Finally, I'd say that the best kind of character to defy authority is a protagonist who's -- you guessed it -- underestimated by the powers that be.
Yeah, you're right, it's hard to blame it entirely on neo-puritanism, because sex is enjoying a bit of a renaissance on cable TV. Onscreen, meanwhile, cultural trends and market trends have formed a perfect storm.
I should find that Pinker article. I noted before that Fort Apache might be underrated because, unlike The Searchers or Stagecoach, it praises the community over the individual.
Actually, the scene with Carl is better than mere wonton destruction. He is tasked with removing the bed of mums to plant something else (he wields a weed cutter, not a golf club) and he has turned this menial chore into a game: he acts out a fantasy that most serious golfers share - being the come-out-of-nowhere rookie hero that wins the Masters' Tournament.
I totally missed that he'd been told to remove the flowers. Not the best example then. Whoops.
"What would I do without my stuff? Would I fall, because it’s propping me up, or would I rise, because it’s weighing me down?"
Whoa. That is thought provoking.
[Aware I sound shallow perhaps that I haven't thought of it like that before.]

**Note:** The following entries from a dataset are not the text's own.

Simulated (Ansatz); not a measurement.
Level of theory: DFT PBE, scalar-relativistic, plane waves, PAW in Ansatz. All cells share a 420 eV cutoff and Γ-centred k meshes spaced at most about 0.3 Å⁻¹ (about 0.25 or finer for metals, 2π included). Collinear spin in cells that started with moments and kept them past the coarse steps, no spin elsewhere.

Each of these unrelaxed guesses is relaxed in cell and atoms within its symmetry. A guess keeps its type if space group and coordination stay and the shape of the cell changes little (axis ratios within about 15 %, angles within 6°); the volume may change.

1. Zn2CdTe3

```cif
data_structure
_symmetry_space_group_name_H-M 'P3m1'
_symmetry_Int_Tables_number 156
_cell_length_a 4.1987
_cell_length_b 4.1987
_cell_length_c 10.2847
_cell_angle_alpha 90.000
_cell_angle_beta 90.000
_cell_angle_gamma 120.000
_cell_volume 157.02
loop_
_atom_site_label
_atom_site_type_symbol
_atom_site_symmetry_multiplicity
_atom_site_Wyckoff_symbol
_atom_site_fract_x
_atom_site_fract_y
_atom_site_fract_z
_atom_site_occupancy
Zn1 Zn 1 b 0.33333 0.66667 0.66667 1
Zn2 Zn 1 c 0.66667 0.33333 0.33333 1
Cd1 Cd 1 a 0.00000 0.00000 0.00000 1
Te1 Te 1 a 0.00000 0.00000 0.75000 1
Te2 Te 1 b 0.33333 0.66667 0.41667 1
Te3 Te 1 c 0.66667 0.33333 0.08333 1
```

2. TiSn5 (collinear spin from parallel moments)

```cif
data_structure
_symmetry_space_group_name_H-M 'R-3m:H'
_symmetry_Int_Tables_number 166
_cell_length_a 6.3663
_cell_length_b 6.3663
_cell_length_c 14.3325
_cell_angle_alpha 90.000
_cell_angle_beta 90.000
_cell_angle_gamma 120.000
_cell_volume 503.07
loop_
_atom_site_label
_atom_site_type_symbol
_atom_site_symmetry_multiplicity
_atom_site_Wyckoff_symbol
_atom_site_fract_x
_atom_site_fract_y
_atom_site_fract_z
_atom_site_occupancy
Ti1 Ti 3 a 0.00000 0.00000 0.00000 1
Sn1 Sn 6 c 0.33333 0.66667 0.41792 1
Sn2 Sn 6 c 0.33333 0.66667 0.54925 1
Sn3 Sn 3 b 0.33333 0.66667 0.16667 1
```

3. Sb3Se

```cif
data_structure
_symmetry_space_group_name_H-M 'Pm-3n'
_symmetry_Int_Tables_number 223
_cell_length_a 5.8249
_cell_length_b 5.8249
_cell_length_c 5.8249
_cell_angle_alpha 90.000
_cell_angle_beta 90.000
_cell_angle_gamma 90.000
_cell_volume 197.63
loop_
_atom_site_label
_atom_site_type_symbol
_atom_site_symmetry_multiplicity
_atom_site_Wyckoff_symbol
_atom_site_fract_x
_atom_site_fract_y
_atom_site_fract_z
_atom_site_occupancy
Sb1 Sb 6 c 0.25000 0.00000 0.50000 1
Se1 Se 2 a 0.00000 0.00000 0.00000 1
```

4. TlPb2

Have you seen Cloud Atlas? Would love to know what you think about that movie. With those it connected with (myself included) it feels like it's resonating as a kind of new myth. Rather than defy authority alone to destroy, defy authority together and create. A meta-narrative that holds up the myth of the American individual and says "nope, wrong way to go about things." I wonder if that's part of why the audience response was so divisive.
This was a really interesting post, thanks.
I doubt I'll make it to see it in the theater, but I'll probably get a screener and see it then. You make it sound like my kind of movie, (though many of the more acidic reviews make it sound like not-my-kind-of-movie). The clash of solidarity vs. individualism is a great good vs. good theme that is too little explored.